During House and Senate hearings on Capitol Hill Wednesday, Clinton conceded reforms are needed, but pushed back against GOP accusations the Obama administration misled the public about the attacks for political reasons.
House Foreign Affairs Committee Chairman Rep. Ed Royce, R-Calif., told Clinton, "Security was not a high priority" at the U.S. Consulate in Benghazi where Ambassador Chris Stevens and three other Americans were killed.
"Security requests were denied," Royce charged.
Democrats have said congressional Republicans cut funding requested by the State Department for embassy security but Royce said the tragedy of Benghazi "was rooted in poor security," not in a lack of funding.
He questioned why security assets were pulled from the region before the attack. Clinton said those assets were focused on the U.S. Embassy in Tripoli, not the consulate in Benghazi.
Rep. Jeff Duncan, R-S.C., accused Clinton of allowing the Benghazi consulate to "become a death trap" and said that was "malpractice."
Rep. Ileana Ros-Lehtinen, R-Fla., pointed out news stories that department officials responsible for not passing on requests for more security to the highest levels were disciplined, and charged the stories were, "Not true!"
Clinton said all four individuals "have been removed from their jobs ... [and] placed on administrative leave." She said federal regulations forbid removing someone because of "unsatisfactory leadership" and urged Congress to change those regulations.

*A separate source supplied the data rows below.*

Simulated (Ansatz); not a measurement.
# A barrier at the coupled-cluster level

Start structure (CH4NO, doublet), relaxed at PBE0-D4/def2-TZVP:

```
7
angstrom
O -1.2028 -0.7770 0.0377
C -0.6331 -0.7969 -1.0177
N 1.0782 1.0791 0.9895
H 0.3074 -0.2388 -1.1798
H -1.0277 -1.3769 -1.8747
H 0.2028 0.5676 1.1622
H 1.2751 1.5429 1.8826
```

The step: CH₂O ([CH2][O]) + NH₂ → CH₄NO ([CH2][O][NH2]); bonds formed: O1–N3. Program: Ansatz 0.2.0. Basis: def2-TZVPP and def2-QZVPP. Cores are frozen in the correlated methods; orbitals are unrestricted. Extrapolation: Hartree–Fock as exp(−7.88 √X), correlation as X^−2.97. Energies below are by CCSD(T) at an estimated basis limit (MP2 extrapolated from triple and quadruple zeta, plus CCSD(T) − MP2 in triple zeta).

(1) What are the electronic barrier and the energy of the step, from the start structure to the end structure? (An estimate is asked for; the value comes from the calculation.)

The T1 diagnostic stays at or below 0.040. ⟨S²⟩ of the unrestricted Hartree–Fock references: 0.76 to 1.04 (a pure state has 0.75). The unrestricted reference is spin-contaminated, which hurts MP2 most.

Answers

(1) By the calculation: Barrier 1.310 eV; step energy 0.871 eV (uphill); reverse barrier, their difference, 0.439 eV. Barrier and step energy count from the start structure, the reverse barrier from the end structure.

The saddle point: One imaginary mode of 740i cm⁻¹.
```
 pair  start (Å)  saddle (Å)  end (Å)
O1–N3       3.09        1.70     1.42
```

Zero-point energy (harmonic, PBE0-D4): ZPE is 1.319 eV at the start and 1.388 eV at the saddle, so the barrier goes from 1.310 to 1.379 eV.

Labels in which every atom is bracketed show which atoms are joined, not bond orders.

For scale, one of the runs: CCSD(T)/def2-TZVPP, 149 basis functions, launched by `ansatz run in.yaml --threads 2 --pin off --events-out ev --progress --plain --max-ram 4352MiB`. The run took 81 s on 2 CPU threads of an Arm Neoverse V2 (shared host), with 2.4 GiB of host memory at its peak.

Democrats were more supportive. Rep. Eliot Engel, D-N.Y., the ranking member, said instead of engaging in "gotcha" politics the committee should be working on solutions.
"Clearly mistakes were made, but let's make one thing perfectly clear, Barack Obama was not responsible for the Benghazi attack, just as George Bush was not responsible for the Sept. 11  attacks and Ronald Reagan was not responsible for the [1983 attack on the Marine barracks in Lebanon]," Engel said.
He also raked Congress on funding.
"In the past two years alone, the administration's request for [security funding] has been cut by half-a-billion dollars," he said.
Earlier Wednesday, during a Senate Foreign Relations Committee hearing, U.S. Sen. John McCain, R-Ariz., blasted the administration and Clinton for what he called a failure to help Libya fight terror. McCain said there were plenty of warnings leading up to the attack on the anniversary of the 2001 attacks on the World Trade Center and the Pentagon, but "with all these warnings, we didn't have a single Defense Department" force to come to the aid of the consulate in the event of an attack.
"I categorically reject your answers [about the events leading up to the Benghazi attack and the U.S. response]. ... The American people deserve answers and they certainly don't deserve false answers," McCain said.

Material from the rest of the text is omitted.